Selecting a Financial Planner

Selecting a Financial Planner

 

Investing for retirement will require you to make some of the most important financial decisions of your life. There are many investments available for purchase. Not all will be suitable for your particular situation.

Financial planners are people who may be able to help you choose the right investments and create appropriate strategies to achieve your financial goals.

Financial planners are authorised by holders of an Australian Financial Services (AFS) license or an Authorised Representative. They often operate through dealer groups. Dealer groups range from ‘institutional’ to ’boutique’.

Institutional dealer groups typically include banks where planners usually operate from bank branches and work to bank provided supervision, compliance and direction. Other large planning groups may operate under a franchise or agency arrangement owned by a large financial institution that provides supervision and compliance as well as allowing some autonomy. They often have access to a more diverse range of products.

Boutique dealer groups often specialise in a particular segment of the community that use an independent approach requiring internal discipline for supervision and compliance. This means that the investment options they offer may be broad.

Selecting a planner is an important decision. You should choose a planner you feel you can work with and can trust. Remember that financial planners earn their living by giving advice and selling products. How they receive payment will vary and may be from:
  • commissions paid from the entry or management fees you pay the companies providing investments.  It is expected that these will be phased out as part of the FOFA reforms; and/or
  • fees charged directly to you

– on an hourly basis for service

– as a percentage of your investments.

For further details see section The Choices in Paying for Financial Advice.

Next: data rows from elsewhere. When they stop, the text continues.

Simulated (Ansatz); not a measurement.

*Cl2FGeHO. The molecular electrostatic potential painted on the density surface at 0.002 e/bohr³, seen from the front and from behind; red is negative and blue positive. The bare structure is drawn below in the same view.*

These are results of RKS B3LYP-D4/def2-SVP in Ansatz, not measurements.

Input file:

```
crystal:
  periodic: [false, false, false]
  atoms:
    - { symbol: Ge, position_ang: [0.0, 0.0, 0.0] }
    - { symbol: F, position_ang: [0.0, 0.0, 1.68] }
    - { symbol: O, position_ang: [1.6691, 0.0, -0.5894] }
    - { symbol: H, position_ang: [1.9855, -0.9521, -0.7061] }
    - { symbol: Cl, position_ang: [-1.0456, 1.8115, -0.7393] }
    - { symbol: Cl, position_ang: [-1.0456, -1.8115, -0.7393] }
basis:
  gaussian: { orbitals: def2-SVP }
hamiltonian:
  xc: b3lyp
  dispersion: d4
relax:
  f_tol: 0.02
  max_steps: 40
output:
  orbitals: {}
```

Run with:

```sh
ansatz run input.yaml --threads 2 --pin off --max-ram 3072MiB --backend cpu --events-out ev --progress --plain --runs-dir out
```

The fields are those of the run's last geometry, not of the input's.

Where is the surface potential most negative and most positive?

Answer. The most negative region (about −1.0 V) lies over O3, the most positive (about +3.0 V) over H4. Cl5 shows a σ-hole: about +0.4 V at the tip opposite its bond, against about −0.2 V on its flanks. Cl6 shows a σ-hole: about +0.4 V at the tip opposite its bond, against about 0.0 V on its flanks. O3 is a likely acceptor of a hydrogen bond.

Checklist to Use When Choosing a Financial Planner

Financial planners are listed in the Yellow Pages and the websites of their professional associations including the Financial Planning Association (FPA), the Independent Financial Advisers Association of Australia (IFAAA) and the Association of Financial Advisers (AFA).  The best advertisement a financial planner can have is a recommendation from a satisfied client so asking friends, relations or colleagues may provide a good referral.

It is worth checking if the FSG given to you has answered the following questions and, if not, seek clarification from your prospective financial adviser.

  1. Does your organisation have at least five years experience in financial planning
  2. Does your organisation hold an Australian Financial Services (AFS) Licence or are you or your organisation an authorised representative of a licensee?
  3. Does your licence restrict the range of investments you can recommend?
  4. Is your organisation free of any obligation to place funds with a particular investment company?
  5. Do you or your organisation have professional indemnity insurance?
  6. Do you provide a written Statement of Advice (SoA) showing all investment fees, commissions and the total cost to me?
  7. Is there a fee to get a SoA?
  8. Does your written SoA explain the Government Income Support and taxation implications of the recommended strategies and products?
  9. Does your written SoA show the risk potential of investments recommended and match them to my risk profile?
  10. Is there any room for negotiation on fees?

Finally: Are there any other fees or charges about which I have not been told?

If the answer to any of these questions does not satisfy you, contact another financial planner.

‘Statement of Advice’ (SoA) referred to in this document can also be referred to as ‘Financial Plan’.

The Advice Given Should:
  • Be in writing and without obligation to proceed.
  • Disclose all entry feesexit fees and any other costs to you in dollar terms.
  • Take into account Government Income Support and taxation implications.
  • Include the exact reasons for selecting the proposed investments, showing how they meet your needs and objectives.
  • Clearly state your risk potential.
  • Provide for ready cash reserves.
  • Spread your investments between product types and investment market sectors according to your risk profile.
  • Indicate the level of income to be generated and match your income needs.
  • Where a recommendation is made to transfer an investment from one product provider to another the reasons for the transfer and any costs should be stated.

Providers of Financial Advice

Australian Financial Services (AFS) Licensee

The Financial Services Reform Act (FSRA) requires all providers of financial advice to hold an AFS licence or be an Authorised Representative of a licensee. As well as covering new entities, AFS licences replaced previous licences for insurance brokers, securities dealers, futures brokers and futures advisers.

A holder of an AFS licence may:
  • provide financial product advice
  • deal in a financial product
  • make a market for a financial product
  • operate a registered scheme
  • provide a custodial or depository service
Authorised Representative

Authorised representatives may be businesses or individuals who have been given authority by the holder of an AFS licence to give advice on and sell their products.

Authorised representatives may hold authority from more than one licensee.

Other Considerations:
You should also satisfy yourself on a range of other issues before choosing to deal with a financial planner.
  • Ask to see a copy of their letter of authority.
  • Ask if they are limited in the products they can recommend.
  • Ask what experience and qualifications they have in financial planning.
  • Ask what source of research they use.
  • Ask if they offer an ongoing service for monitoring the plan/portfolio and what fees are charged for the service.
  • Ask if the adviser will give advice which is suitable to your investment needs and financial circumstances.
  • Ask what you should know about any risks of the investments or investment strategies recommended.
  • Ask what information the adviser maintains in your file and whether you can examine my file.
  • Ask if you can instruct the adviser to buy or sell your investments.

Always remember, it is your money so when selecting a financial planner don’t be shy to ask questions. It may also be wise to obtain statements of advice from more than one financial planner before investing your money.